Supreme Court Update: Environmental Protection Agency v. EME Homer City Generation, L.P. (12-1182), American Lung Association v. EME Homer City Generation, L.P. (12-1183) and Order List
Greetings, Court fans!
We're back to bring you the third case from Wednesday, as well as this week's orders.
In Environmental Protection Agency v. EME Homer City Generation, L.P. (12-1182), together with American Lung Association v. EME Homer City Generation, L.P (12–1183), the Court addressed an EPA rule on air pollution emitted in one state but affecting downwind states. The aptly-named "Good Neighbor Provision" of the Clean Air Act is targeted at ensuring that pollution from upwind states does not "contribute significantly" to the inability of downwind states to meet national air quality standards. In 2011, the EPA issued a rule under the Good Neighbor Provision which created a two-step process to regulate emissions by upwind states. In step one, the EPA screened upwind states to determine their impact on air pollution in downwind states. States found to have a "significant" impact on air quality in other states were subjected to step two, which created a complicated process for reducing air pollution emissions. Among other things, this process took into account cost-effectiveness. It also provided each targeted state with a "budget" of air pollution that the state could emit, and allocated that budget among in-state sources (a.k.a. "cap-and-trade"). The D.C. Circuit vacated the rule on the ground that the states should have been given an opportunity to propose their own plans for allocating their "budget" among in-state sources. The panel also found that the EPA's two-step plan was an unreasonable interpretation of the Good Neighbor Provision because, among other things, it treated all regulated upwind states alike, regardless of their relative contribution to the overall problem, and did nothing to guard against potential "over-control."

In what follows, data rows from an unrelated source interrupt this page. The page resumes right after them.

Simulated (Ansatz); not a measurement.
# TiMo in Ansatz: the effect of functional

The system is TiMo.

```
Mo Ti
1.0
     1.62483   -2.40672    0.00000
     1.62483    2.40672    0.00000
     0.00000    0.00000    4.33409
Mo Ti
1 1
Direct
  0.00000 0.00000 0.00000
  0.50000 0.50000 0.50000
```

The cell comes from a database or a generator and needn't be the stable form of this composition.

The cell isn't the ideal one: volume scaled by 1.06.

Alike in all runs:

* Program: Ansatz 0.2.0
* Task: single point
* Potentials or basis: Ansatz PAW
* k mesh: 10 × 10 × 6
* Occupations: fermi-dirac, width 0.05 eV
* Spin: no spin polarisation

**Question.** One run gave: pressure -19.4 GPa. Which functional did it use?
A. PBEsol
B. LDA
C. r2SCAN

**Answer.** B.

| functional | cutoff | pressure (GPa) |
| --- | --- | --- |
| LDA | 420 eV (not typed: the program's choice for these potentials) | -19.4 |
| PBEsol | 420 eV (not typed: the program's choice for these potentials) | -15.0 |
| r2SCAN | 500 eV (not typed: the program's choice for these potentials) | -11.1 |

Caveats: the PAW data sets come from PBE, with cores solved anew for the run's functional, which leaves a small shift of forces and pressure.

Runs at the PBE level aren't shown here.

The Court reversed, in an opinion by Justice Ginsburg, joined by the Chief and Justices Kennedy, Breyer, Sotomayor and Kagan. First, the Court found that nothing in the statute required the EPA to allow states to propose their own plans for allocating their budget among their in-state sources. Second, the majority disagreed that the EPA's interpretation of the Good Neighbor Provision was unreasonable. Noting that the case bore a "notable resemblance" to Chevron, Inc. v. Natural Resources Defense Council, Inc. (1982) (the leading case on deference to administrative agencies, which is now often referred to as just "Chevron deference"), the majority found that the statutory language in the Good Neighbor Provision was ambiguous, and the EPA's construction of it was reasonable. The Court observed that allocating responsibility among the states for airborne pollution was a difficult question. Quoting language from the King James Bible that one cannot tell from "whence [the wind] cometh, and whither it goeth," the Court stated it is hard to identify where air pollution comes from, or where it will travel to. Downwind states can be affected by air pollution from a number of upwind states, and upwind states can pollute more than one downwind state. Indeed, some states are classified by the EPA as both "downwind" and "upwind." Faced with the intricacies of this issue, the EPA's plan, including its consideration of the cost-effectiveness of measures to prevent pollution, was a reasonable interpretation of the Good Neighbor Provision. Focusing on cost-effectiveness made good sense, as it would require states that had done less in the past to catch up with the technologies and changes implemented by their neighbors. Finally, to the extent that the EPA rule led to "over-control" – which the majority found scant evidence of in the voluminous record – an upwind state could bring a particularized, as applied challenge. There was no need to invalidate the rule in toto.
Justice Scalia dissented, joined by Justice Thomas. (Justice Alito did not participate.) For the dissenters, the Good Neighbor Provision was not ambiguous, and the EPA was not free to consider compliance costs. Further, the EPA's refusal to allow states to submit their own plans transformed the Clean Air Act's "program based on cooperative federalism to one of centralized federal control." This transformation of the Clean Air Act's structure was, according to Scalia, an abuse of discretion. (In an unusual move, Justice Scalia issued a corrected version of his dissent after commentators noticed the original opinion mischaracterized Whitman v. American Trucking Association (1999).)
Also this week, the Court granted cert in two cases:
Jesinoski v. Countrywide Home Loans, Inc. (13-684) asks, with respect to the Truth in Lending Act, "Does a borrower exercise his right to rescind a transaction in satisfaction of the requirements of [15 U.S.C. §1635] by ‘notifying the creditor' in writing within three years of the consummation of the transaction … or must a borrower file a lawsuit within three years of the consummation of the transaction?"
Yates v. United States (13-7451) asks, with respect to the Sarbanes-Oxley Act's "anti-shredding" provision, which makes it a crime for anyone who "knowingly alters, destroys, mutilates, conceals, covers up, falsifies, or makes a false entry in any record, document or tangible object" with the intent to impede or obstruct an investigation: is a fish a tangible object? More specifically, was John Yates, a commercial fisherman charged and convicted under this provision for destroying purportedly undersized, harvested fish from the Gulf of Mexico after a federally-deputized officer had issued him a civil citation and instructed him to bring them back to port, "deprived of fair notice that destruction of fish would fall within the purview of 18 U.S.C. § 1519, where the term ‘tangible object' is ambiguous and undefined in the statute, and unlike the nouns accompanying ‘tangible object' in section 1519, possesses no record-keeping, documentary, or informational content or purpose?"
Enjoy the weekend! We'll be back with more decisions and orders as they are released.